Nominative Fair Use Under the Trademark Laws
Howard Wintner writes: The Second Circuit, and the district courts within it, have recognized the nominative fair use doctrine and used it for numerous years, including several district court decisions adopting the Ninth Circuit's test. However, prior to 2016, the Second Circuit had not endorsed either the Ninth or Third Circuit's test for nominative fair use.
August 07, 2017 at 02:01 PM
8 minute read
This article will address the doctrine of nominative fair use under the trademark laws. In a prior article, I discussed the doctrine of descriptive fair use. In a descriptive fair use case, the defendant uses the plaintiff's trademark to describe its own product or service. In contrast, in a nominative fair use case, the defendant uses the plaintiff's trademark to describe the plaintiff's product, even though its ultimate goal is to describe its own product or service.
In the Ninth Circuit
The nominative fair use doctrine was first recognized by the Ninth Circuit in New Kids on the Block v. News America Publishing, 971 F. 2d 302 (1992). The elements of this doctrine in the Ninth Circuit are that: (1) the product or service in question must be one not readily identifiable without use of the trademark; (2) only so much of the mark is used as is reasonably necessary to identify the product or service; and (3) the user must do nothing that would suggest sponsorship or endorsement by the trademark holder.

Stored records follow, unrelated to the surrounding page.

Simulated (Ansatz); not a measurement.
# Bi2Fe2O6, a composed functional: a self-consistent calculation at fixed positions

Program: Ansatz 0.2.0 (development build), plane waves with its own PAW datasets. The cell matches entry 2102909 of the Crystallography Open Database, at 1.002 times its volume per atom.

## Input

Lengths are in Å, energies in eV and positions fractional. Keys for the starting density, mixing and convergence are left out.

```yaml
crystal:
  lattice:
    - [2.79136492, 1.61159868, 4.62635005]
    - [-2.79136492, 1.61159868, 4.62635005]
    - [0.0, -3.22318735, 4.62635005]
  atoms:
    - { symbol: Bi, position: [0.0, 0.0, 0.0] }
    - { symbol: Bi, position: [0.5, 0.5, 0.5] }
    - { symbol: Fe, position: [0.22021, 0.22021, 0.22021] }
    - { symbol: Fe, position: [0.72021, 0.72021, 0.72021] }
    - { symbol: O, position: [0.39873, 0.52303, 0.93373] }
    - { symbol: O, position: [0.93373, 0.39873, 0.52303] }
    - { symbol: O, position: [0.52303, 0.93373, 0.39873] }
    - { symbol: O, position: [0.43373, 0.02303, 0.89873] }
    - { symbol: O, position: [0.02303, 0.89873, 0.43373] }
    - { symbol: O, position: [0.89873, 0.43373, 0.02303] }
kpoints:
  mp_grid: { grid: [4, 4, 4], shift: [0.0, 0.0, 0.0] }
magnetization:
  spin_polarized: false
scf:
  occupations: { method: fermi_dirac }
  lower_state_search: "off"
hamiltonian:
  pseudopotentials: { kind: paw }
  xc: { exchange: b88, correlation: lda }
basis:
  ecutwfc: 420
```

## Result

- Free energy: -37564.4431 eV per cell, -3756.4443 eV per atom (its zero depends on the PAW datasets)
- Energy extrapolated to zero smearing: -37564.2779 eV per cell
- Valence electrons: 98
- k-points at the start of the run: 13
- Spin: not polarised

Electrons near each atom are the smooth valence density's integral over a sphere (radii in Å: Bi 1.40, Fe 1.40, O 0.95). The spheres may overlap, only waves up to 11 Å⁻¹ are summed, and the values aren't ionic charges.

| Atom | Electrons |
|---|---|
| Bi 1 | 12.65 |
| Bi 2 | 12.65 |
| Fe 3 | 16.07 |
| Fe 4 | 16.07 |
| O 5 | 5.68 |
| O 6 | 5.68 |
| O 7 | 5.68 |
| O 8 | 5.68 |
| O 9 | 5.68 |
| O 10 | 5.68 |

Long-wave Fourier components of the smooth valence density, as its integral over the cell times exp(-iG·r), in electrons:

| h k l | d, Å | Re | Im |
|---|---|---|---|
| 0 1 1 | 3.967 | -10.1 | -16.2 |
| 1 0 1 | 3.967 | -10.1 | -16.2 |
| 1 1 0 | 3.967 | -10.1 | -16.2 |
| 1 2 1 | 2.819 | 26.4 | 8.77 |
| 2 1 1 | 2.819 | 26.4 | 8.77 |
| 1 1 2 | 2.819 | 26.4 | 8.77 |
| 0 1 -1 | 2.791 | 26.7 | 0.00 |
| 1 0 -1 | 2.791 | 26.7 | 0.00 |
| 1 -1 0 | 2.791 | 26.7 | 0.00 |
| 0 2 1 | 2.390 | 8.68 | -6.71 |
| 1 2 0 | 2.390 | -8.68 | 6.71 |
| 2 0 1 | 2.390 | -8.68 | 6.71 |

In New Kids, the plaintiff was a popular teen band, and the defendants were two newspapers. The newspapers used the trademark to publicize their telephone polls about the band. The Ninth Circuit found that all three requirements were satisfied. First, the newspapers could not offer this “service” without use of the band's name. Second, the newspapers only named the band in order to identify them as the subject of the polls. Third, nothing in the announcements suggested endorsement or joint sponsorship by the band. Significantly, in the Ninth Circuit, the nominative fair use analysis is not an affirmative defense. Rather, it replaces the multipart likelihood of confusion test. Cairns v. Franklin Mint Co., 292 F.3d 1139, 1151 (9th Cir. 2002).